I’ve just about finished reading the “Blue Book” (which is burgundy) – the Report to the upcoming General Convention.
Arkansas will be happy to know that Bishop Edward Thomas Demby is included in the proposed revision of Lesser Feasts and Fasts, sharing April 14 with Henry Beard Delany, the second African American bishop, and father of the famous Delany sisters. The Standing Commission on Liturgy and Music has created an entirely updated proposed calendar for lesser feasts, adding many new observances (no one from LFF was dropped). The new publication would be called “Holy Women, Holy Men: Celebrating the Saints.” And we’ll have three readings for each commemoration instead of two.
Another major contribution from the Liturgy and Music Commission is a thorough and flexible resource of liturgies and prayers for healing from loss related to childbearing and childbirth, “Rachel’s Tears, Hannah’s Hopes.”
If you’d like to look at “Rachel’s Tears, Hannah’s Hopes” and at the proposed replacement for Lesser Feasts “Holy Women, Holy Mean” you can access a pdf online. The report from the Standing Commission on Liturgy and Music is nearly 400 pages however.
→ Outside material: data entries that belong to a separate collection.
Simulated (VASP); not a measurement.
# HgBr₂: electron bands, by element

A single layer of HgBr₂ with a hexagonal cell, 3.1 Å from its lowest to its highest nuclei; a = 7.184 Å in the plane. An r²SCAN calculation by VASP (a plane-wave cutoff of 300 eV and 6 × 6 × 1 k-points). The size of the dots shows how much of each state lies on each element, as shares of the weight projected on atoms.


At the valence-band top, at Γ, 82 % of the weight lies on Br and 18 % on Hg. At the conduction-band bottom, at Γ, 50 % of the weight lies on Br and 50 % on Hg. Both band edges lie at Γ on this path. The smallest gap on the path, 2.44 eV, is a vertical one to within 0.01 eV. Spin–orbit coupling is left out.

The other item that caught my attention in the Blue Book was a proposed “Statement on Interreligious Relations,” developed by the Standing Commission on Ecumenical and Interreligious Relations.
This statement is intended to establish a foundation for the Episcopal Church in our processes in interreligious and interfaith dialogues. Just as the Chicago-Lambeth Quadrilateral serves as the basis for our ecumenical conversations with other Christian bodies, the Commission proposes this text as a basis for our conversations with other religions. I found it to be a remarkable and compelling piece of work, worthy of study and debate.
If you would like to read it, it is Resolution A074. The resolution is at the bottom of page 154 of the Blue Book. The explanation and the Official Text is pages 155-162. It is about 2/3rd of the way through the Commission’s report, click to access on line.
(the first part of this report includes the proposed agreement with the Moravian Church. You’ll have to scroll past that to page 155)
Just a taste of it the proposed “Statement on Interreligious Relations”:
9. “Today the picture of the world we have to carry is of the earth seen from space. Borders and boundaries are fluid, easily fractured, and unstable. The peoples of the earth will either survive together or perish together. Paradoxically our entire world is, at the same time, housed inside the flat screens of computers that provide immediate access to almost anyone or anything at anytime, anywhere on the planet. Crises and conflicts that were once local matters and seemed to be none of our concern are now global.”
14. “We understand the Holy Scriptures to be inspired by the Holy Spirit of God and at the same time the work of human authors, editors, and compilers. …We believe the Holy Spirit continues to guide us in our growing understanding of the Scriptures, which are always to be interpreted in the widest possible context of God’s redeeming love for all people.”
17. “…It is not a unity of opinion or a sameness of vision that hold us together. Rather, it is the belief that we are called to walk together in Jesus’ path of reconciliation not only through our love for the other, but also through our respect for the legitimacy of the reasoning of the other.”
26. “…In all of this, we affirm that Christianity needs to be lived and presented as ‘a way of life’, rather than a static set of beliefs.”
27. “Christians being to the conversation Jesus on and beyond the Cross. We see the Cross as transformative for every faith tradition including Christianity itself. We present the Cross as the Christian symbol and act of self-emptying, humility, redemptive suffering, sacrificial self-giving, and unvanquished love. Jesus’ death and resurrection frame the dialogue for us. Values such as reconciliation, peace-making, and forgiveness are what we bring to the discussion of salvation.
28. “Our invitation in dialogue is to ask all religions to tell us where they embody such values and how they experience and understand what we call salvation…”
And from the concluding paragraph 34:
“Interreligious relations are no longer about competing faiths, but about mutual demonstrations of Love Incarnate. We close this statement encouraged by Dr. King’s word: ‘Love is the key that unlocks the door which leads to ultimate reality. This Hindu-Muslim-Christian-Jewish-Buddhist belief about human reality is beautifully summed up in the first Epistle of St. John: “Let us love one another; for love is of God; and everyone that loves is born of God and knows God. The one who loves not does not know God, for God is love. …If we love one another God dwells in us, and God’s love is perfected in us.”’”
I think it is an important piece of work and worth attention.